She unpacks bags of dirt and tells me how deep she would like the old soil, the new soil, and the magic begins. She has pansies, and I have herbs. Curry plant, rosemary, chives, basil and cilantro all give a sad smile from having spent two days drying out. They were being acclimated to the Alaska weather. I have spent the last six months acclimating to Alaska.
I aerate, mix, aerate, even out soil. I breathe in the sun, the soil, her smile. I breathe in, and let it all out. I have acclimated, I am home. After six months, we have decided we are staying.
It seemed very prudent and adult. And, in the end, I think it was the right choice. I had already packed all of my worldly belongings into a storage building, helping bookshelves hover in midair over storage boxes and a television screen. We did the math – between NYC storage unit rent for a year and the cost of one or two trips to visit my stuff, it was cheaper to move everything up rather than keep it all there.
The prudent part of it was the deal that it was a six month experiment. That we might be intermingling our households, but I wouldn’t get rid of much that I brought, and that we’d keep most of the boxes (that had not been too damaged in transport). That if six months passed and I could not do Alaska, or she could not live with me, or visa versa… we could ship me and my world back to the lower 48. That there was no harm in that choice either – that going back to being long distance was an option on the table. Because Butterfly and I are both pretty good at being hermits in our own right. But we have turned out to be pretty good hermits together as well.

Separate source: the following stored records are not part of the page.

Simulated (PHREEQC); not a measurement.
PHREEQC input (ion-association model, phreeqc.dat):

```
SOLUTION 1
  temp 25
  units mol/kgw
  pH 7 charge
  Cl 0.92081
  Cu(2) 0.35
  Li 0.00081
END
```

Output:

A week ago I broke down the boxes, and we moved them to an attic that I spent the time to re-organize. I build the storage shelves I had brought with me, and her holiday decorations are now easy to find, to pull down. We got rid of the old golf clubs. I painted the porch and touched up the side of the house.
Six months in a life has flown by so fast. In two lives. In a world-wide web of friends, family, and more
I moved out of my apartment in Brooklyn in July, relocating to Queens. From there I roamed, and finally ended here. Before it shipped, Jeff Mach and his boy Alex came and claimed my TV and shelves… because they rock, and because I put a call out on social media. Social media is a blessing to me – on the road, in Alaska, in having woven a web worldwide of spiritual seekers, old lovers, friends, allies, kinksters, faeries, primal radicals, queer activists, family, leather folk, pagans, spirit workers, heart kin. It keeps me feeling closer. It keeps me locked into you as well – a collective place called home.
I am also home. I swept up the garage. I water the herbs each morning, painting a pentacle in the soil with my wand/sprinkler can. We looked at flooring, and recently bought some bamboo. We bought a porn DVD together (one of the ways perverts know they are together is shared, signed, porn).
You are home. You are in your web.
At Dark Odyssey Surrender this year, we wove a web. It was inspired by/copied from the work that Lady Pandion, Skywalker and I did at Circles of Kink down in Florida. A giant circle of hemp rope strung around the room, with each person holding onto it. Before entering, each person chose a bundle of yarn on a yarn-card (that I had made and bundled in advance, with a few helpers), and told to visualize on that yarn all of what they want to bring to the event, and are hoping from the event. One at a time (then two at a time, then four), folks entered the circle. The rule? Any time you cross a line, you wrap around it, knot to it, or catch it in some way.
Over, under, around and through they danced. Spider ballet clad in leather and lingerie. A deep breath, a slow grind, laughter and sighs. We move and shake, and as each red crosses an orange, each orange a blue, the web shakes. Shakes with our breaths, grinds, laughter and sighs.
We each touch one another. Even if we do not know it, or know how.
The web hung on the wall throughout the weekend, and at the end, folks at the closing ritual danced it, and took a piece home. The rest bundled up, twisted up, and was placed on the altar once more. One of the producers then took it home, to let its ashes fly, with the blessings having been danced. Blessings asked to dance and ripple out, as the world called for them.
You are my grandmother, having painted when you were in Turkey. You are a silkscreen artist in Bali I have never met. You are the Olan Mills photographer who took the picture of my parents and I, when I was still in lilac lace. You are Jody Bergsma, calling forth Bear. You surround me. You are in my web.
You are the girl who I bit in elementary school when you and your friends had beat me up. You are the boy I made out to while listening to Phantom of the Opera for the first time. You are the girl who fisted me when she was drunk, while I was in a strait jacket, who did not recall having done so the next morning. You are the old woman who I met at the bus stop on the way to TNG in NYC. You have shaped me. You are in my web.
You are my silent tears at the bus stop. You are leathers draped in history. You are my songs etched with memory. You are whispers and secrets in the middle of the night. You are stories proclaimed upon the wind. You are my web.
I sweep away the cobwebs in the corner, and remove the last remnants of the vole who tried to move in before I did. We take the dogs for a hike, and wonder why, yet again, we have allowed our golden retriever to douse herself in mud. Butterfly kisses me on the cheek on the way into the kitchen. You are my web.
Anchorage is beautiful. Highs and lows, depth and discovery, healing and hope, The Blacklist and bumps along the way, great food and delicious nights. Anchorage is beautiful. You are part of my web.
I am in my web. Ready to catch my dreams.
I have, after all, caught so many already. You. You, my web.